A Feminist Tries to Explain Conservative Women

In an unintentionally hilarious bit of “journalism,” a feminist writer at Marie Claire brutally lambasted conservative women in what just may be the most ironic attempt at uniting women this week. There’s only one problem: in describing conservative women as protectors of mean old misogynist men driven only by a need to get ahead, the writer Jessica Valenti failed miserably in her sourcing. As The Daily Signal’s Kelsey Harkness put it on Twitter:

That’s right. Valenti, defender of womanhood, could not be bothered to actually interview conservative women before writing things like this:

Take [Sarah Huckabee] Sanders and [Kellyanne] Conway, who have both publicly dismissed women who have spoken out about sexual assault. Their defenses are clearly cynical and serve a political purpose, but for conservative women more broadly, going along with the idea that women lie about assault—or blaming women for sexual harassment by claiming that they somehow brought it on themselves—can be a form of self-protection. Believing that other women are “bad”, and that that’s why something terrible happened to them, enables you to convince yourself that you are safe.
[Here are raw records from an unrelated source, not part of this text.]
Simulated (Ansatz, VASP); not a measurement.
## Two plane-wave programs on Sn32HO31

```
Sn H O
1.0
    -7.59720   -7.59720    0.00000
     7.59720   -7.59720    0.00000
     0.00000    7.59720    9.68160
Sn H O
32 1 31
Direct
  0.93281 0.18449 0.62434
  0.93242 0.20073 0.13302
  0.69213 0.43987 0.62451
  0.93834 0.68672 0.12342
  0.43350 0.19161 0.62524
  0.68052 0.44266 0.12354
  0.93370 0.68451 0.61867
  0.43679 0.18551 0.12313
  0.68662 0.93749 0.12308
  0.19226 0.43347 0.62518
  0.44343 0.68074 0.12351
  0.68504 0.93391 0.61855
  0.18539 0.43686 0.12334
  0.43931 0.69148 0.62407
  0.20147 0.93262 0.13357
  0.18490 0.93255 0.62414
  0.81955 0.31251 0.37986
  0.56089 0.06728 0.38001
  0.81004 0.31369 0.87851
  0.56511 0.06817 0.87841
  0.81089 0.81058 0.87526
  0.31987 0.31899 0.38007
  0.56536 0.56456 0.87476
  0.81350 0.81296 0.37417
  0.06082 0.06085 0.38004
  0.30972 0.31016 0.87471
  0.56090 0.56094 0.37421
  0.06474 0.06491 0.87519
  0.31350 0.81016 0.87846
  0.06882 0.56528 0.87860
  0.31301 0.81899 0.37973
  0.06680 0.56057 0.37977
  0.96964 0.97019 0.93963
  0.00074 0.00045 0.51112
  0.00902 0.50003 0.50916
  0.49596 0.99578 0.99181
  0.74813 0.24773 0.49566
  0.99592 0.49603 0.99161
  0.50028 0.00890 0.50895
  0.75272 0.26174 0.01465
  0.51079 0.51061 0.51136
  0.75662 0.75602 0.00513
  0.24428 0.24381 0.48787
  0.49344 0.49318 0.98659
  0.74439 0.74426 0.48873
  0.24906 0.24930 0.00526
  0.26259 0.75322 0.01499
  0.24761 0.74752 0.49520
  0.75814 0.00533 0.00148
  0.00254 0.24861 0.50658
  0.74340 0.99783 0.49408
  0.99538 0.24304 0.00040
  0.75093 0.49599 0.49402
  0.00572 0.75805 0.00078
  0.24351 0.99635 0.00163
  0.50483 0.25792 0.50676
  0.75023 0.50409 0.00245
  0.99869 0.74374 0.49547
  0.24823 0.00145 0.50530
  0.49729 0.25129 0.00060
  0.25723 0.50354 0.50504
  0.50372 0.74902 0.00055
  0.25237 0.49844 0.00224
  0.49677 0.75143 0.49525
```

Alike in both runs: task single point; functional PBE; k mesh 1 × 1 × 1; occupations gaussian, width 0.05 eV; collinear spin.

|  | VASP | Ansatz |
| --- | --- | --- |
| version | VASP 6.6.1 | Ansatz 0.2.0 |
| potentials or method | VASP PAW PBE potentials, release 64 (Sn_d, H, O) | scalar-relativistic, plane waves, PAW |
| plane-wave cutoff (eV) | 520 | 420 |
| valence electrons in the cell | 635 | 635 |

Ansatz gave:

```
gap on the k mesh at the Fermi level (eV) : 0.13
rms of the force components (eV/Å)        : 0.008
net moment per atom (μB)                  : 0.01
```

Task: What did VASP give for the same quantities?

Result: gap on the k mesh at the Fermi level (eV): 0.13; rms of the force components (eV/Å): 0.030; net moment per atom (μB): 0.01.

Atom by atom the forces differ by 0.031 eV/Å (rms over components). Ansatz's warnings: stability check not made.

Another long-used strategy for women leaders on the right has been amassing power by arguing that other women shouldn’t have any.

Oof, those are some pretty nasty charges to levy against your fellow ladies, Jessica. Especially without talking to any on the right side of the aisle. I mean for all you know, Sanders and Conway have had terrible experiences with liberal men and radical feminists, have felt marginalized by the Jessica Valentis of the world rather than by powerful conservative men, and that’s why they don’t see things the way you do. (Had you interviewed me, for example, that’s what I would have told you.)

Or maybe the suggestion that they can’t get ahead on their own merits, brains, and grit from ladies such as yourself is a bit distasteful to them, so they naturally gravitate toward people — and that includes men — that don’t immediately see them as dependent on men to make their mark like you do. And you do.

Or perhaps the fact that you think these ladies are undignified in the professions they dedicate long hours to (“[T]hey enjoy incredibly successful careers and high profiles at the expense of their dignity.” ), away from husbands and families, leaves a bad taste in their mouths. Maybe your shortchanging them turns these ladies toward conservative ideals that actually place a value on that time and effort rather than cynically calling it a ploy to curry favor with the All Powerful Male you seem convinced rules the world.

Or perhaps conservative women chafe at the idea that their desire not to be perpetually deemed a victim, and their lack of desire to wear vaginas as hats, somehow “paved the way… for sexual assault in the 21st century.” Because it strikes me as obvious that if you’re wearing the female sex on your head, you’re the ones reminding men what’s under your skirt all the time.

In short, Ms. Valenti, if you want to know what makes a woman conservative, a really quick and dirty way to find out is to ask a conservative woman. You may find that they have a belief that other conservatives, both male and female, let them work and live without deciding for them what their motivations are, without constantly trying to turn them into victims, and without calling them enablers of misogyny. It is tragically funny that progressive feminists remain dedicated to a pronounced lack of awareness that they do exactly what they charge conservative, misogynistic men of doing: putting all women into a single box.

And conservative women are smart enough to see that. Which you’d know had you decided to interview one.